The Ohio Supreme Court addressed workers' compensation in September 2020 in Crown Services v. Miami Valley Paper Tube. It is an interesting opinion because it addresses what we refer to as "venue" or the place where trial is to occur, and also jurisdiction or the authority to hear a case.

Judge David Langham

Judge David Langham

Various statutes define these, and there are distinctions from jurisdiction to jurisdiction. The specifics of this case address a subcategory of venue selection called "non conveniens."

Non conveniens allows "a court with jurisdiction over a case to dismiss it because the convenience of the parties and the interest of justice would be better served if the case were brought in a court having proper jurisdiction in another venue," according to Webster. Thus, a court that can hear a case does not necessarily have to hear a case. This is dependent upon the existence of some other court having jurisdiction, though.

Crown Services was a temporary staffing company that provided employees to a variety of businesses, including Miami Valley Paper Tube.

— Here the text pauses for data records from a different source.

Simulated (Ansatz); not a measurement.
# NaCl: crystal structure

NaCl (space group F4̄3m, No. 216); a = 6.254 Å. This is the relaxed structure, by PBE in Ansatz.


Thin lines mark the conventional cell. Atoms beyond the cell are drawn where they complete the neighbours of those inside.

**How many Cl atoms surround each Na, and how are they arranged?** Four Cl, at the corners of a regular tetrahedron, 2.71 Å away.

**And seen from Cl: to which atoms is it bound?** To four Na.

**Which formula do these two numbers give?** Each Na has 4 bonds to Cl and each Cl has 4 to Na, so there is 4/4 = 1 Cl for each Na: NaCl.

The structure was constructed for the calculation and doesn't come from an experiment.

So, an Ohio manufacturer contracted with a Kentucky-based staffing company to procure labor. The relationship between the two companies was contractual, as are the vast majority of interactions between companies. It behooves those in business to understand contracts.

This general staffing agreement provided for the provision of staff and "required Crown to maintain workers’ compensation insurance for its employees in accordance with the laws of Kentucky," where it was located. In fulfillment of that requirement, Crown obtained a workers’ compensation policy from Zurich Insurance. 

Additionally, the contract included "a forum-selection clause establishing that the agreement is governed by the laws of Ohio." Thus, the "validity and interpretation of" the contract would be governed by Ohio's laws. In addition, the two parties agreed that the exclusive personal jurisdiction would belong to the state courts of Ohio.

The word "exclusive" is pretty clear. Therefore, any dispute regarding this contract would be decided in Ohio courts according to Ohio law. This is not because any such dispute would otherwise necessarily be so constrained, but because the two parties to the contract agree to that constraint. 

In 2017, there was a work injury at the Miami Valley plant in Crittenden, Kentucky. Crown (the employer) and Zurich (carrier) "became obligated under Kentucky law to pay workers’ compensation benefits" of almost $2 million. They thereafter sued Miami Valley in an Ohio court to recover the expenditures to the injured worker in the amount of $1,944,807. 

Essentially, the employer and carrier claimed Miami Valley "breach(ed) ... the staffing agreement" in failing to "properly train employees, provide employees with safe working conditions and properly control and safeguard the premises." Miami Valley tried to change the venue, arguing it had no ties to the Ohio county in which the E/C had sued, but that motion was denied. 

Miami Valley next sought to dismiss the lawsuit "based on the doctrine of forum non conveniens. The Ohio company was seeking to litigate the issue instead in Grant County, Kentucky. Crown and Zurich opposed the motion, asserting the contract clause that agreed to the jurisdiction of Ohio's courts. Notably, it is not uncommon for parties to a contract to "forum shop" and contractually select the court that will decide disputes. It is likewise not uncommon for a party to seek a more favorable forum when litigation later becomes necessary.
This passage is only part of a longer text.